The initial method that I proposed would only require adding some kind of “slice type” to indicated when a broadcast is being applied to eachslice, eachrow, etc. It does not do any functional composition and it doesn’t change the broadcasting machinery, but it allows for the mapping I described above. Let’s call this optimization data contraction, because instead of iterating the elements of x, it contracts or fuses some of the axes to apply F.

I really like that you described this as functional composition. I was not explicitly thinking of it that way (even though I use in my post), but I think this point of view actually makes things much clearer. I would argue that Julia’s broadcasting already does functional composition. Consider the code below:

y = f.(g.(h.(x)))

As described in the original blog post, a naive implementation of broadcasting would first apply h to each element of x, then apply g to each element of h.(x), then f to each element of g.(h.(x)). Operator fusion is an optimization that maps

y = f.(g.(h.(x))) ==> y = (f ∘ g ∘ h).(x)

Of course, broadcasting does not do this explicitly (i.e. there is not a preprocess step where the broadcast machinery composes all the functions in an expression). Instead, since broadcasting is lazy and nested, the machinery “lifts” the compose operation into the Broadcasted type. So, by having iterating over the data be outer-most loop, the composition happens at “materialize time.”

The downside to data contraction is that it makes iterating the data the inner-most loop. This breaks the “materialize time” operator fusion. But there are cases (e.g. dot.(Ref(y), X) .+ b) where the efficient code requires both data contraction and operator fusion. To facilitate this, we need to make explicit the functional composition in broadcasting as something that can be overloaded by users. Again, even though I use dot ∘ + in my example, at no point will I actually apply this composed function to anything. This was my way of allowing the user to explicitly apply operator fusion and data contraction together, since in the end what actually gets executed is the BLAS call for X * y + b.

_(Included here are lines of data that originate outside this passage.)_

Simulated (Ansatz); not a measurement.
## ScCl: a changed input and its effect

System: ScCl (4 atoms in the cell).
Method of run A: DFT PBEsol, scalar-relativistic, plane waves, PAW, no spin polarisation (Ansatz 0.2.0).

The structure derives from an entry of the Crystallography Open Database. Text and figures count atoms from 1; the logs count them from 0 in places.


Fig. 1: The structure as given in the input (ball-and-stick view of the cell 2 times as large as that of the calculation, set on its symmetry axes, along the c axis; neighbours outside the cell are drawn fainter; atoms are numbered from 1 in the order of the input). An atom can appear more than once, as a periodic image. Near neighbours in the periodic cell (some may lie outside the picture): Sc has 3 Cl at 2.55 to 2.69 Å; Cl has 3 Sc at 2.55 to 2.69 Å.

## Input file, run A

EDIT: Also to be clear, the two “modes” of broadcasting I described above would actually be interoperable. So normal broadcasting and operator fusion will still happen as expected is no one overloads anything. If someone overloads dot to apply data contraction, then there would be this kind of barrier where dot is routed to matmul then normal broadcasting/operator fusion proceeds as normal. Additionally, someone could further overload the new explicit composition function so that dot followed by + is routed to BLAS’s A * x + b, then again normal broadcasting proceeds for the other expressions.